I just finished "Little Brother," Cory Doctorow's young-adult science fiction novel from last year; and I recommend it highly. It's strongly reminiscent of the Robert Heinlein juvenile novels of half-a-century ago: A propulsive plot centering on a young, smart, iconoclastic hero who is in a tough situation and has to think his way out of it. Actually, that's not quite true: The hero has the option of surviving by simply lying low and ignoring what's happening around him. But that wouldn't make a very interesting book; and it wouldn't convey Doctorow's message of doing something about the world.
The hero, 17-year-old Marcus Yallow, is a techno-fan who spends his time learning computer tech from the inside out and thwarting the oppressive surveillance systems at his San Francisco high school. Then, when the city is attacked by terrorists, Marcus and his friends are picked up by the Department of Homeland Security and brutally interrogated, simply because they were out on the street during the incident. After his release, Marcus is deathly afraid that the DHS will pick him up again. But he also vows to take down the DHS for creating a police state of fear that is doing little to stop actual terrorists. And so, he becomes what some would call a monkey-wrencher, and others would call, well, a terrorist, as he wages a guerilla war against a repressive government.
Much like a Heinlein book, this novel wears its Electronic Frontier Federation philosophy on its sleeve -- a philosophy hammered home by the afterwords from a security expert and from a university-based hacker. The message is that to keep themselves free, young people need to question and try to break security systems, firewalls, and cyphers; and publish the results when they do so. The reasoning (made explicit several times) is that security systems that depend on secrets are weak. Only a security system whose weaknesses are probed and explored and remedied actually works. Doctorow draws his parallels to cryptography: cyphers that depend on keys being kept private are apparently far easier to break than ones where the underlying code is made public, so that thousands can come up with exceptions and exceptions to the exceptions.

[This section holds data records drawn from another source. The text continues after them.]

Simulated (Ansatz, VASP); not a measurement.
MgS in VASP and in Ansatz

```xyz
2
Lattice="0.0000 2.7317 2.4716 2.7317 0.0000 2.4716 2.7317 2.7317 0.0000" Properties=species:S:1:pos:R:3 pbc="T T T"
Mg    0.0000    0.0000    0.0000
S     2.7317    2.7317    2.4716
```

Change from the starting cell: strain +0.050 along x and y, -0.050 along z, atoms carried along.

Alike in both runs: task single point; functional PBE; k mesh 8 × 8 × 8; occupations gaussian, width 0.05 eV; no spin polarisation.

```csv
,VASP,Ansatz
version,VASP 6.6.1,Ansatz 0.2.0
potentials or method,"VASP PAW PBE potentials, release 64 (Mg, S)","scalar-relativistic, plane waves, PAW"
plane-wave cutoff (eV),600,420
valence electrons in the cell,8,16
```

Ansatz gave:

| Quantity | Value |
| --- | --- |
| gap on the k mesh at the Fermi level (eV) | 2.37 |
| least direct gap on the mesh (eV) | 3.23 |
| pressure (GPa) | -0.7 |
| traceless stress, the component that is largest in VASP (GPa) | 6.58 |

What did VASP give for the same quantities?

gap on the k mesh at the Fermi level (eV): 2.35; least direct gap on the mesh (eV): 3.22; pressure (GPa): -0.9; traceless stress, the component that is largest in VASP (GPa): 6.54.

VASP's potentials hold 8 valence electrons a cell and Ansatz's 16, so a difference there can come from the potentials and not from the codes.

Of course, the problem with this philosophy is that it works so long as people have good intentions. If they want to use hacking to get rich, or to mess up people's lives for fun, learning how to crack systems will only help them in their dark pursuits. Doctorow would likely respond that if good people know how to hack, they can stop the bad hackers. Perhaps, but the cynic in me draws parallels to mutual nuclear deterrence.
Any book that raises such questions, and is highly entertaining to boot, deserves to be read.